Differential privacy is an inherently interdisciplinary field, drawing researchers from a variety of academic communities including machine learning, statistics, security, theoretical computer science, databases, and law. The combined effort across a broad spectrum of computer science is essential for differential privacy to realize its full potential. To this end, this workshop aims to stimulate discussion among participants about both the state-of-the-art in differential privacy and the future challenges that must be addressed to make differential privacy more practical.
Specific topics of interest for the workshop include (but are not limited to):
Submissions: Authors are invited to submit a short abstract of new work or work published since July 2023 (the most recent TPDP submission deadline). Submissions must be 4 pages maximum, not including references. Submissions may also include appendices, but these are only read at reviewer's discretion. There is no prescribed style file, but authors should ensure a minimum of 1-inch margins and 10pt font. Submissions are not anonymized, and should include author names and affiliations.
Submissions will undergo a lightweight review process and will be judged on originality, relevance, interest, and clarity. Based on the volume of submissions to TPDP 2023 and the workshop's capacity constraints, we expect that the review process will be somewhat more competitive than in years past. Accepted abstracts will be presented at the workshop either as a talk or a poster.

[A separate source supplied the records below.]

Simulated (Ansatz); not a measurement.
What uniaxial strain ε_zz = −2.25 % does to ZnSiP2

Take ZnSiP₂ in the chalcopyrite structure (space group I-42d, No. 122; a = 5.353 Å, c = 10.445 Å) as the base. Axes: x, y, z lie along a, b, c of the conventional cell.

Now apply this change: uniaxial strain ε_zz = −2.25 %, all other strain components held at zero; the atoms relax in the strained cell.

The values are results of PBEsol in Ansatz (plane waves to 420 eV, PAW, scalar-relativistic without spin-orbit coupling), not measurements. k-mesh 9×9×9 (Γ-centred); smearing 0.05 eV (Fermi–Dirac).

The workshop will not have formal proceedings and is not intended to preclude later publication at another venue. In-person attendance is encouraged, though authors of accepted abstracts who cannot attend in person will be invited to submit a short video to be linked on the TPDP website.
Selected papers from the workshop will be invited to submit a full version of their work for publication in a special issue of the Journal of Privacy and Confidentiality.
We are very grateful to our sponsors whose generosity has been critical to the continued success of the workshop. For information about sponsorship opportunities, please contact us at tpdp.chairs@gmail.com.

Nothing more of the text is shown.